My initial approach is to have a POC to completely scale down (scale to zero) the primary and replicas having just the my_search_index 0 s STARTED runTask-1 for the search traffic. In the above experiment I was able to delete the shards and still the search traffic is working. I was able to handle the segment replication side to exclude primary when it has flag "remove_indexing_shards.enabled": true and while its being removed, exclude search replicas in the same way.

## Document Search
curl -X GET "http://localhost:9200/my_search_index/_search" -H 'Content-Type: application/json' -d '{
  "query": {
    "match": {
      "title": "Sample Document 1"
    }
  }
}' | jq '.'

Now next steps is

Have the shard API _cat/shards/ to even remove this message UNASSIGNED ALLOCATION_FAILED.
Since Primary shards are remove,d we cant scale up the search replicas, have a mechanism to scale the search replicas from existing remote store or from existing search replicas.

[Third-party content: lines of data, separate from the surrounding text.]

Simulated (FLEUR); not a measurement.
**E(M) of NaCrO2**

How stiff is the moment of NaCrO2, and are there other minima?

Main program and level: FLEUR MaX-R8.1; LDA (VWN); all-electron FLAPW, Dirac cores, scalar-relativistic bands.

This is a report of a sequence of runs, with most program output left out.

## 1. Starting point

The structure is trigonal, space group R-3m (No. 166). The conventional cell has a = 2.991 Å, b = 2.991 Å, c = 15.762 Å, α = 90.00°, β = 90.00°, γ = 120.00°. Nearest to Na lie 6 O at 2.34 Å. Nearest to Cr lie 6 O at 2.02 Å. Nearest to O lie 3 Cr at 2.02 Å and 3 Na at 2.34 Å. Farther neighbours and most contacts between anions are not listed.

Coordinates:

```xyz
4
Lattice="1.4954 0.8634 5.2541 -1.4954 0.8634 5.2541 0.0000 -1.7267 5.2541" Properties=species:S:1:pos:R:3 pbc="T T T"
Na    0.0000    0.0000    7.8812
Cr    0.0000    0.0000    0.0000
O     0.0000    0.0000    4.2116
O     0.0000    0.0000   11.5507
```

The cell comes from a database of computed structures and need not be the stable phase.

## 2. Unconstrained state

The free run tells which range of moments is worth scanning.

curl -X PUT "http://localhost:9200/my_search_index/_settings" -H 'Content-Type: application/json' -d '{
  "index": {
    "number_of_search_only_replicas": 2
  }
}'

Better cluster status to show when primary is removed and just having the search replicas.
Do one final sync and the search replicas should refresh these segments before the primaries are removed.
Restore the primaries and replicas from existing cluster settings when "remove_indexing_shards.enabled": false.

Thank you
@getsaurabh02

prudhvigodithi · 2024-11-15T17:36:21Z

Had an offline sync up with @mch2 and yes we should be able to remove the custom allocation decider (RemoveIndexingShardsAllocationDecider) which was added previously, I have added some new changes main...prudhvigodithi:OpenSearch:searchonly, running

curl -X PUT "http://localhost:9200/my_search_index/_settings" -H 'Content-Type: application/json' -d '{
  "index": {
    "remove_indexing_shards.enabled": true
  }
}'

Directly modifies the routing tables and closes the primary and replica shards having only search replicas and allowing the search traffic.

From

curl -X GET "localhost:9200/_cat/shards/my_search_index?v&h=index,shard,prirep,state,unassigned.reason,node,searchOnly"
index           shard prirep state   unassigned.reason node
my_search_index 0     p      STARTED                   runTask-0
my_search_index 0     r      STARTED                   runTask-1
my_search_index 0     s      STARTED                   runTask-2

To

curl -X GET "localhost:9200/_cat/shards/my_search_index?v&h=index,shard,prirep,state,unassigned.reason,node,searchOnly"
index           shard prirep state   unassigned.reason node
my_search_index 0     s      STARTED                   runTask-2

When updated to "remove_indexing_shards.enabled": false should switch back to the existing state of primary and replicas.

Now next steps is:

Do one final sync before the primary shard is closed and the search replicas should refresh these segments.
Search replicas should identify the "remove_indexing_shards.enabled": true and stop the continuous sync and should only resume once changed to false and primaries are up and running.
Better cluster status to show when primary is removed and just having the search replicas.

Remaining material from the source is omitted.